Bottom line: Based on the Nickelodeon cartoon series, The Last Airbender presents a mythical story about a young boy who must master the elements to save a war-torn world. The film is targeted toward kids and families, and the three main characters are kids. Martial arts style violence occurs throughout (mostly performed in a fantastical style using water, air, earth and fire), and some perilous scenes may be frightening to very young viewers.MPAA Rating: PG, for fantasy action violence
Guide Age Recommendation: 7+
Runtime: Approx. 103 minutes
Release Date: July 1, 2010
The Last Airbender - Overview
In the mystical world of The Last Airbender, Earth, Air, Water and Fire nations used to live in harmony, until the day that the Fire Nation attacked. In each nation, select individuals have the power to bend their element to their will. The Avatar, who was the people's link to the spiritual world, could master all four elements, and he kept the world in balance. But one day, he disappeared, leaving everyone vulnerable to the Fire Nation's ambitions.
100 years later, all of the air nomads have been wiped out, and the Fire Nation continues to advance on the Earth and Water peoples. A Southern Water Tribe waterbender named Katara and her brother Sokka find a young boy who has long survived in an air bubble in the ice, and he is revealed to be the last airbender and the Avatar. No sooner is the Avatar, Aang, out of the ice than the fire nation is upon him. Pursued by the Fire Nation on one hand and Prince Zuko, the banished son of the Fire Lord, on the other, Aang reveals that he has thus far only mastered airbending, and he determines that he must travel to the Northern Water Kingdom in order to find a master to teach him waterbending.
Katara and Sokka journey north with Aang on a flying water buffalo named Appa. They overcome many obstacles along their way, and they try to encourage the people to rise up and fight the Fire Nation. When they arrive in the north, though, the Fire Nation and Prince Zuko are right on their heels. An epic battle ensues as fire meets water, and in order to have any hope of beating the fire nation, Aang must learn to master not only water, but also his own emotions.

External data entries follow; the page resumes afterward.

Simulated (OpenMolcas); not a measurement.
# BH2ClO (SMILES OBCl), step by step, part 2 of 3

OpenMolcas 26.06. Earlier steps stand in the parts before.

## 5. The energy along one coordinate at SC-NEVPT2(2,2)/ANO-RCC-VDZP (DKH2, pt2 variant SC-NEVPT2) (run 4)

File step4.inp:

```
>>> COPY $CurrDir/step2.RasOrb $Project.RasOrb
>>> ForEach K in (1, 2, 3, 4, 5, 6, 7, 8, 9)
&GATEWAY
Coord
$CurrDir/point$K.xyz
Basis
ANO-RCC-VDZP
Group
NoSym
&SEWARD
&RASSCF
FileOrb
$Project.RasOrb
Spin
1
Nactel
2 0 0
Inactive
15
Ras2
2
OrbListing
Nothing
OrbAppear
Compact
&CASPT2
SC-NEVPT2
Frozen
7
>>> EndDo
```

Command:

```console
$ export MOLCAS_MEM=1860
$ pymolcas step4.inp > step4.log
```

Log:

The Last Airbender - Guide Review for Parents
The Last Airbender is based on the Nickelodeon TV series, Avatar: The Last Airbender. Aimed at kids seven and up, the TV show is actually quite remarkable for a kids' series. Seeing their favorite characters come to life in a live-action movie is exciting for kids, and the movie doesn't forget its audience, so the content you see in the TV show is pretty much what you get in the movie, but in live action. However, kids who follow the series and are old enough to know the difference may be disappointed by the movie version.
The Last Airbender has a few hits -- the Northern Kingdom looks great, the back story on Aang adds a lot, and Appa looks fantastic. But, there are also a lot of misses. The movie is way to short to develop the characters well, and the story feels incredibly rushed. Also, the scenes with Fire Lord Ozai are quite underwhelming.
Kids are pretty forgiving, though, and the fantasy/action/adventure elements coming together in a story where it's up to kids to save the day will be a winning combination for many. The movie also conveys a positive message through Aang, who is destined to save the world but committed not to hurt anyone in the process. The protagonists are kids who are trying to help others and do the right thing.
The Last Airbender does contain martial arts style violence throughout. Some of the fighting is hand-to-hand or involves weapons like swords, but the focus is on benders, who use martial arts style movies to control the elements. Young kids may be frightened during scenes of peril, especially those in which the firebenders are throwing fireballs. Also, the concept of manipulating water, earth or fire may be enticing to some kids to imitate at home, which could obviously be dangerous, or at the very least, messy.
The Last Airbender - Content Overview*May contain spoilers.
- Violence (High): Characters in The Last Airbender practice martial arts style fighting and bending of the elements throughout the entire movie. Characters use knives and swords, engage in hand-to-hand combat, throw fireballs and start things on fire, use air to blow their enemies away, use water to trap others or throw ice crystals at them, and bend earth to throw large rocks or create ground swellings. Some characters are bound with ropes or chains. The movie culminates in a large scale battle. Very little blood is shown, and the fighting is pretty fake looking to adults, but probably not to young kids.
- Scary Scenes (Medium): Scenes listed under "violence" may be scary to young kids. Young kids may also be frightened by the firebenders during scenes when there are a lot of flames and the benders are throwing fireballs or shooting fire at their enemies. In one scene, the skeletons of Aang's people are shown, which causes him to get very upset. He glows and the wind becomes fierce. Very young kids may be frightened by a large dragon who appears in the movie, but it turns out to be friendly.
- Sex/Nudity (Low): A boy and girl kiss on the lips.
- Drugs and Alcohol (None)
- Language (None)
- Disrespectful/Imitative Behavior (Extreme): Characters engage in martial arts fighting and manipulate air, water, earth and fire, which might be enticing for some kids to try.
- Sad/Unsettling Scenes (High): Aang finds out that all of his people have been wiped out. We hear that Katara's mother was taken by the Fire Nation and killed, and their father is fighting in the war. In a flashback, we see Prince Zuko's father burn his face and banish him. A spirit (in the form of a fish) is killed and a young girl sacrifices her life to save it.
- Movie Topics Kids Might Have Questions About: spirits or the spirit world, reincarnation, war, the loss of a loved one, tattoos, banishment, oppression.
The Last Airbender - On Blu-ray
The Last Airbender is available on Blu-ray as part of a combo pack that also includes the DVD and a digital copy. Bonus features include behind-the-scenes features, deleted scenes, outtakes and more.